PASSING
Witnesses to
the HOlocaust
THE TORCH:









Become a witness and make others a witness by sharing our website and stories with your friends. Whether it is sharing our link on Facebook or telling a friend, we appreciate you passing the torch.
PASS THE TORCH.
SHARE OUR STORIES.


Helga Weiss
Survivor
Hi, my name is Abbie Heseman and I decided to learn and share the story of the Holocaust survivor, Helga Weiss. For my outreach, I wrote an article for my local newspaper. I decided to write an article because many people read the newspaper, and it was the most effective way to get her story shared to a wide range of people.

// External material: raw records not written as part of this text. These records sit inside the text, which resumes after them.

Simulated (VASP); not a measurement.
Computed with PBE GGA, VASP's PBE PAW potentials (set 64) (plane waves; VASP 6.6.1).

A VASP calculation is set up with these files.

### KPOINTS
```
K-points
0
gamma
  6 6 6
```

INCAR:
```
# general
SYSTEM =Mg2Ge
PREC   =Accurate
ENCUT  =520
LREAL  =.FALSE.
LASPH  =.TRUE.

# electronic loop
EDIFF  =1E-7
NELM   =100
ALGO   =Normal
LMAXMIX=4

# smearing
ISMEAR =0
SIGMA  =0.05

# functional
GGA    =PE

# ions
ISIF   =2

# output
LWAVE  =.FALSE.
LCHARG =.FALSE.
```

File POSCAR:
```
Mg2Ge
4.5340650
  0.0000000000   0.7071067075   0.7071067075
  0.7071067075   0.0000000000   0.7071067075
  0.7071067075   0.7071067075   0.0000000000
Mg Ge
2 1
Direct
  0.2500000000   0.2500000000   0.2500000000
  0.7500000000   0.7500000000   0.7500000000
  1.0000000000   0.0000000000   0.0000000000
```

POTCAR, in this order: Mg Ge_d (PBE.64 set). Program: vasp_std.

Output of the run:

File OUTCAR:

Overcoming the Holocaust’s Former and Existing Obstacles
By Abbie Heseman
As humans we are faced with obstacles, and how we choose to conquer those obstacles says something about our character. Obstacles, minor or major, can be defeated. At times we know what to do in order to overcome an obstacle, but other times defeat seems imminent. As a student studying the Holocaust, I have found that an obstacle we all face today is losing the character witnesses of the Holocaust. How we can overcome this is simple: keep telling the stories of the victims and survivors and keep the story of the Holocaust alive. This is the story of Helga Weiss, a girl who used her art and mind to overcome and survive the obstacles of the Holocaust.
Helga Weiss was born in 1929 in Prague to Otto and Irena Weiss. From a young age, Helga’s father encouraged her to pursue music, but her gift was art. She always kept a sketchbook and drew everything around her. At the age of eight, when talk of war surfaced, Helga began writing in a journal because she knew it was important. When the Germans invaded Czechoslovakia in 1939, Jews were faced with discrimination. Suddenly Jews were not allowed to speak or come in contact with non-Jews; that meant Jews would lose their jobs and children would be exiled from schools. Helga recalls wearing a yellow star labeled “Jude” to classify the Jews from non-Jews and make it easier for the Germans to enforce punishment.
In October 1941, Jewish Deportations became prominent. Jews began to pack their belongings in preparation for what might lie ahead. As Helga witnessed her friends and family summoned for deportation, she feared she would be next. In December 1941, German soldiers came to the Weiss home for their deportation to the concentration camp Terezín. Here, Jews were divided into buildings; Helga and Irena were kept together, but Otto was sent across the camp. Helga tried to find ways to contact her father, so she drew a picture of her surroundings and sent it to him in secret. Her father’s response encouraged her to document more: “Draw what you see.” By drawing what she witnessed, she was able to express her thoughts and emotions rather than keeping them in. Drawing helped Helga keep her sense of humanity as Nazis attempted to take it away. Three years after their report to Terezín, Otto was transported to help build a ghetto. Days later, Helga and Irena found they were going to another concentration camp: Auschwitz. Before Helga was transported, she gave her diary and drawings to her uncle who worked in the records department. He bricked the documents into a wall to keep them hidden from the officers.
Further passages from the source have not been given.